The ever higher demand on the performance of headlights in automobiles drives automation and precision requirements of suppliers. A novel, compact dimensional measuring machine, designed by the DYMACO Group, now makes use of a 6-axis parallel-positioning and alignment system to provide more flexibility for in-line automated dimensional measuring of headlamps in the automotive industry.
Custom hexapod automates metrology processes in the DM401 DYMACO dimensional measuring machine
The DYMACO Group develops, designs, builds, and supports engineered-to-order automation systems, specializing in inspection and assembly equipment using intelligent motion control, vision, and robotics. The company has a rich history in the automotive lighting industry, having supplied automation systems and solutions for a number of automobile manufacturers.

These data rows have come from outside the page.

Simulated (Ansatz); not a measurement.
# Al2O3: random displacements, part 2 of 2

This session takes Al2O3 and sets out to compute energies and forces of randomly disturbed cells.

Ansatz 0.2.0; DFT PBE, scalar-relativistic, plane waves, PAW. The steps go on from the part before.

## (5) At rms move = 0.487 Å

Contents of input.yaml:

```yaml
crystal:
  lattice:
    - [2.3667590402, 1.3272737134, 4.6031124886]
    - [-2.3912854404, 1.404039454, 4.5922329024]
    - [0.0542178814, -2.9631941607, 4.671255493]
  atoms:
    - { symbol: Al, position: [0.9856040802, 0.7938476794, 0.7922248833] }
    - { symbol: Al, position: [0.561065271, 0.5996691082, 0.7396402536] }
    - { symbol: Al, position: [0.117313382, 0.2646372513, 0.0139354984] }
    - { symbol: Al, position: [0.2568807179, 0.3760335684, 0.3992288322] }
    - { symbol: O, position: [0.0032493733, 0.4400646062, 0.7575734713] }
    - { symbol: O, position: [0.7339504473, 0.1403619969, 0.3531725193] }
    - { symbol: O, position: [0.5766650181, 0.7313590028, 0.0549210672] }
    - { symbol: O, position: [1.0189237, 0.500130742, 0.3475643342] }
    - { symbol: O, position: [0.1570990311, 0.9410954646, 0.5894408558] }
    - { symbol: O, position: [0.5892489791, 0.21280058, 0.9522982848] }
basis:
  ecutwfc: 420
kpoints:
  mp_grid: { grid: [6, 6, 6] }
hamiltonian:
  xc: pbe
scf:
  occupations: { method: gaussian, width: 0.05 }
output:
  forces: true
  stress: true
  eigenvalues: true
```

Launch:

The DYMACO DM401 Series inspection machine system uses specific measurement points for initial calibration based on computer aided design (CAD) data of the lamp. The lamp is picked from the production line and placed inside the inspection machine onto the hexapod 6-axis positioning system. The sample is adjusted quickly inside the machine to any defined position in 6D space with precision in the micron range. This is a fully automated metrology process.
DYMACO Dimensional Measuring Machine
The motion engine of the DM401 Series inspection machine is based on a customized H-820 Hexapod, engineered by Physik Instrumente (PI).
H-820 Hexapod Parallel Positioning System
Hexapods
Hexapods, also known as Stewart platforms or Gough/Stewart platforms, are 6-legged parallel-kinematic mechanism structures. In its most common form, a hexapod consists of two platforms, one fixed and the other movable, which are connected and supported by 6 actuator legs (struts) that expand and contract, acting in parallel between them. Coordinated motion of these struts enables the movable platform, and devices mounted to it, to move in any direction, operating with 6 degrees of freedom (DOF) relative to the other base platform. With 6 DOF the movable platform is capable of moving in the 3 linear directions – X, Y, Z (lateral, longitudinal, and vertical), and the 3 angular directions (pitch, roll, and yaw) singularly or in any combination. Because hexapods have all 6 DOF, they can perform manipulations that cannot be done with any other traditional motion system.
In a parallel-kinematic, multi-axis system, all actuators drive only one single platform, resulting in extremely low moving mass (inertia), high stiffness, and excellent dynamics and step/settle performance with high precision.
The latest versions of hexapods are capable of delivering unprecedented, ultra-precision resolution to as low as 0.03 microns (33 nm) of incremental motion, and some can provide velocity of several 10 mm/s, making them a preferred robotics system for industrial testing and positioning.
Hexapods’ high level of accuracy is a combination of extremely precise parts, precision assembly and testing, and sophisticated algorithms built into their high-speed controllers that take into account the exact tolerances of each strut and joint, and provide precise coordinates to each of the actuators.
Hexapods require the definition of a fixed pivot point as the center of rotation. Advanced hexapod designs make use of a virtual programmable pivot point for rotational alignment tasks, allowing motion around any point, not unlike the human hand.
The latest PC-based digital controllers, facilitated by open-interface architecture providing a variety of high-level commands, allow choosing any point in space as the pivot point for the rotation axes by software command. Target positions in 6-space are specified in Cartesian coordinates, and the controller transforms them into the required motion-vectors for the individual actuator drives. Any position and any orientation can be entered directly and the specified target will be reached by a smooth vector motion. The pivot point then remains fixed relative to the platform.
Hexapods, like this one from PI, allow the user to change the center of rotation and coordinate the system with a simple software command.
Flexibility for Automated Production Processes
Hexapods provide motion in XYZ and pitch, yaw, roll, and come in different configurations for applications including fiber optic alignment, motion simulation/cancellation, and image stabilization. Load capacities range from 4.4 lb. to several tons.
Recent hexapod designs provide extremely high stiffness and rigidity of their components and all moving parts, such as its bearings, joints, and drive screws. This results in high natural frequencies – 500 Hz at a 22 lb. load – which prevents bending in the struts or in the movable platform, making these hexapods capable of extreme accuracy and an ideal tool for precision machining, metrology, inspection, and testing applications.
Hexapods have a long history in automotive manufacturing. In fact, hexapods were first employed in industry in the late 1940s, operating within an automotive application. With the design developments that hexapod systems have recently experienced, automotive manufacturers requiring extreme high resolution and high accuracy can better capitalize on these advancements to reduce set-up and processing time, overall production cycle times, and ultimately reduced cost of operation.